As goes nearly without saying, the primary source of light in our solar system is our sun, a yellow dwarf star approximately 4.5 billion years old. The intense nature of the heat and light emanating from the sun blocks out most other light in the immediate area, which makes it all the much more perplexing that this ghostly glow is able to be discerned.
According to an ongoing project named SKYSURF, nearly 200,000 images from the Hubble Space Telescope have been analyzed to determine what this glow might be. It seems that while the glow is extremely faint (with NASA describing it as analogous to a handful of fireflies across the entire night sky), it absolutely is still there. In surprisingly horror movie-like terms, NASA also describes the effect as being like turning out the light in a closed-off room and still finding a tiny bit of light mysteriously emanating from the walls themselves.
The most likely explanation for the glow pervading the solar system is that there is some kind of previously undiscovered dust floating through the space immediately around us. As with many scientific discoveries, the notion of this undiscovered dust in the solar system has to be postulated from the observed effect rather than direct evidence of it (at least for now). Basically, for this glow to exist, it can be reasonably theorized that light is reflecting off something and even if we cannot currently see it, that we can see its secondhand presence is something to go on.
This is very similar to how we generally have to assume the existence of the fabled black holes not by directly seeing them, but by observing how the gravity of some object is causing light itself to bend around something incomprehensibly huge and dense. While we cannot see this possible dust, we can hypothesize that its presence in the solar system is what is causing this. What it actually is and why it would form itself into the imperfect spheroid that is the solar system can only be guessed at for now.
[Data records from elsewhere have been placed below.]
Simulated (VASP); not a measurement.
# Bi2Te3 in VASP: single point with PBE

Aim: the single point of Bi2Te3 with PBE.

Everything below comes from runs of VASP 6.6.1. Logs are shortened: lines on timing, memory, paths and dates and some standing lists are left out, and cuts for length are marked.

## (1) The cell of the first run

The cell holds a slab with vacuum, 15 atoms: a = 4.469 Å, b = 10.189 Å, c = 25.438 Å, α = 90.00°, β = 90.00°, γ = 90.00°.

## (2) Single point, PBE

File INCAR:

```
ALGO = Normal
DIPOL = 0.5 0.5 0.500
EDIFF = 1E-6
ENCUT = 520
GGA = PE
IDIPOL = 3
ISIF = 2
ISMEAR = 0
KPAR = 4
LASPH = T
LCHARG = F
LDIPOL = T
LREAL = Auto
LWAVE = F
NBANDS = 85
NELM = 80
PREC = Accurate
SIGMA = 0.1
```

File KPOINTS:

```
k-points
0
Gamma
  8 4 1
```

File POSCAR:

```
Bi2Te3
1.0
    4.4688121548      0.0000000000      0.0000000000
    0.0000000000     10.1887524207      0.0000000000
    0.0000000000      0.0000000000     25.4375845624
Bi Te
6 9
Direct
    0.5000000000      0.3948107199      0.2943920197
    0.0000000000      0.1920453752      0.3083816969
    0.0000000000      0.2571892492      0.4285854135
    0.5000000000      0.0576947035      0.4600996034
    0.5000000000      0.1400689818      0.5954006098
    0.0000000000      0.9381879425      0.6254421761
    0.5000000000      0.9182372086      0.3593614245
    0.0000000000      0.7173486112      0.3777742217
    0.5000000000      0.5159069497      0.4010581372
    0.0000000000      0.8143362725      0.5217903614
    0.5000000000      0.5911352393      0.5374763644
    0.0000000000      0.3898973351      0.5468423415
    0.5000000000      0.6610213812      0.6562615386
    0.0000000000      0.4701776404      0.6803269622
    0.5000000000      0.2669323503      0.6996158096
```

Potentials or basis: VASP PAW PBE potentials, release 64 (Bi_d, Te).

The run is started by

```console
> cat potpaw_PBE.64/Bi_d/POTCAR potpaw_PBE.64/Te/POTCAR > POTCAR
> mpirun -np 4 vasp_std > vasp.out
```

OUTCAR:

SKYSURF is continuing to research this mysterious glow and will likely find new and even more bewildering phenomena to hopefully explain it. Every day, scientists find unheard of things in the vastness of space, from the terrifying notion that our galaxy is surrounded by the decaying corpses of innumerable astronomical bodies or that black holes may be singing bizarre songs into the emptiness. Compared with that, a mild glow actually sounds pretty cool.